Chilcott says that willingness to do whatever was needed led to stronger support than they expected for 2007. "Andy Rihs [BMC's owner] is passionate about the sport, and is as enthralled with the development of an organization as he is with the promotion of his brand in the short term," Chilcott said. "He has a big-picture view. He is providing a level of sponsorship that may not make sense in year one on a balance sheet but is seed money that in the long run will help him sell a lot of bikes."

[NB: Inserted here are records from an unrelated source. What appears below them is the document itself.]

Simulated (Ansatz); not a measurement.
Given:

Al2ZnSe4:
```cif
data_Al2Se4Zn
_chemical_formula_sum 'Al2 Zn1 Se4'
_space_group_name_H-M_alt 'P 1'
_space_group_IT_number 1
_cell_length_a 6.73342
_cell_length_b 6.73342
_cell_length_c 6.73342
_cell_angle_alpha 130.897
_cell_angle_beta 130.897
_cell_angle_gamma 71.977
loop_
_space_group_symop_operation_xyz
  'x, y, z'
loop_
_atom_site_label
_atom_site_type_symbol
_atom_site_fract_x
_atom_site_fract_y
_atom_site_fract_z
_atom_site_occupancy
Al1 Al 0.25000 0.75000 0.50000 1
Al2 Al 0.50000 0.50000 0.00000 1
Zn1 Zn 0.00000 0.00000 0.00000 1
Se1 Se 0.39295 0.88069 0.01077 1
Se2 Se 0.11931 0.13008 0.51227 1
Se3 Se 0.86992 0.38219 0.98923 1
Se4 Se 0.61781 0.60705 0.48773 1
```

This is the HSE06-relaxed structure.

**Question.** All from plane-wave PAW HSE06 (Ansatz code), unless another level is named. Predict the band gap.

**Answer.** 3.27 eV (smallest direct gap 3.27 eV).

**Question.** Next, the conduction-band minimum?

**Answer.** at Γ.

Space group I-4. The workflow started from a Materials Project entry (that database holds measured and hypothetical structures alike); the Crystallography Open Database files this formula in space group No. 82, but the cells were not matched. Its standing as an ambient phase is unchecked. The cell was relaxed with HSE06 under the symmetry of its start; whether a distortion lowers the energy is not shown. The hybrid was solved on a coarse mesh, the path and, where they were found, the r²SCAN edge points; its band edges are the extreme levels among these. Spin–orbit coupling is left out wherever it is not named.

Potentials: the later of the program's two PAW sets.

Because of the help, Chilcott says that although he hasn't built a team that can "overpower everybody like some of the teams have done," he's tried to assemble a squad that can challenge at America's new Continental Tour. "Our focus is on the stage races more than any other thing," he said. "We're lucky to have an increased UCI calendar in the US, races that are raced by international-calibre fields and in the international style. So we've designed the team with that goal in mind; doing well in bigger stage races. The Tour of California, Tour of Georgia, Tour of Utah and Tour of Missouri are our four biggest events."

With the first of those goals, the Tour of California, only weeks away, does Chilcott feel his team is ready? "It's the most important race of the year for everybody. We're ready. The guys have worked hard. I'm confident that we will make a good showing."

New guys

The BMC brain trust
Photo ©: Steve Medcroft
(Click for larger image)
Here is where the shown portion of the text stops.